Musikermobilitet i Østersøområdet i 1600- og 1700-tallet
Abstract
The Mobility af Musicians in the Baltic Area in the Seventeenth and Eighteenth Centuries
This article is a supplement to the discussion of Baltic Music Culture ("Die Musikkultur des Ostseeraumes") – a concept introduced by Carl Allan Moberg in 1957.
Eight German-texted passport ledgers preserved in Denmark have served as valuable source materials for examining the mobility of musicians in the 17th century. Used by the military, these ledgers kept track of persons travelling in and out of Copenhagen from 1663 to 1669 and in 1671. Each ledger entry is dated and records the individual's name, occupation, destination and/or place of departure. Approximately 225 different musicians appear in these ledgers (their personal information appears in the appendix of this article).
The information attained from the ledgers reveals that musicians were divided into three general categories: Trompeter, Organist or Musikant, and that the most common place of travel was the Baltic area: Denmark-Norway, Sweden and the commerce cities of Northern Germany (from Königsberg in the East to Bremen in the West). The social milieu in the Baltic area is reflected by the musicians in these records – court musicians, city musicians, organists, military musicians and special musicians whose territory was limited to rural areas.

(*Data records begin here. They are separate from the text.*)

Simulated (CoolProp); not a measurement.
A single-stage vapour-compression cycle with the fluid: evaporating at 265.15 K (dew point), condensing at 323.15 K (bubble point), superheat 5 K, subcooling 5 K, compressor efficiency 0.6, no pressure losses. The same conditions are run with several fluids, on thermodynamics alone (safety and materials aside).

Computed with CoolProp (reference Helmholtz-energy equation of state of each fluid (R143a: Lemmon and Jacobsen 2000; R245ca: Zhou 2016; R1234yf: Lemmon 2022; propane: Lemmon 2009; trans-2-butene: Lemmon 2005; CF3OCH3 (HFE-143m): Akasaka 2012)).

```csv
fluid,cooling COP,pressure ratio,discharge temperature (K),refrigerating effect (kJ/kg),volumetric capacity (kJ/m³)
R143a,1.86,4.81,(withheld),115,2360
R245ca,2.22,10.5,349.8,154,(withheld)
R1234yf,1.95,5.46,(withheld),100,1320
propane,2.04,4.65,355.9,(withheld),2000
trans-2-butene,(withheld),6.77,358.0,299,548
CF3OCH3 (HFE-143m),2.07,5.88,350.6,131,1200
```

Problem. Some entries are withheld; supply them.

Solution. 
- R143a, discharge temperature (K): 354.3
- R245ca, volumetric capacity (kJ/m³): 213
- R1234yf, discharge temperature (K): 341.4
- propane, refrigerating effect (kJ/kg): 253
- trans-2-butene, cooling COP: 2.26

Comparisons are made between the seventeenth-century ledgers and Copenhagen's passport ledgers from 1788-1790. Also discussed are the critical source problems associated with the use of passport information.
Finally the mobility of musicians is discussed specifically, and it is concluded that the dominant direction of movement was from south to north, from Germany to Denmark-Norway and Sweden. Although there was some movement between Denmark and the old Danish provinces in Sweden, Danish-Norwegian and Swedish musicians primarily worked in their own respective countries. In general, mobility was greater in the 1600s than in the 1700S. The courts attracted Italian, French, English and German musicians, but for the most part it was only the Germans who settled in the North and whose descendents remained there. City musicians in Denmark-Norway held permanent offices, whereas the more prestigious organists and trumpeters shifted between various appointments. While the courts oriented themselves towards the rest of Europe, the cities oriented themselves more locally to the Baltic region. Although political situations in the Baltic area had some effect on the mobility of musicians, economic and social circumstances carried the greatest influence. In Denmark city musicians and peasants shared a close relationship, however, the general social movement of musicians tended to flow from the military and court levels to the civic level.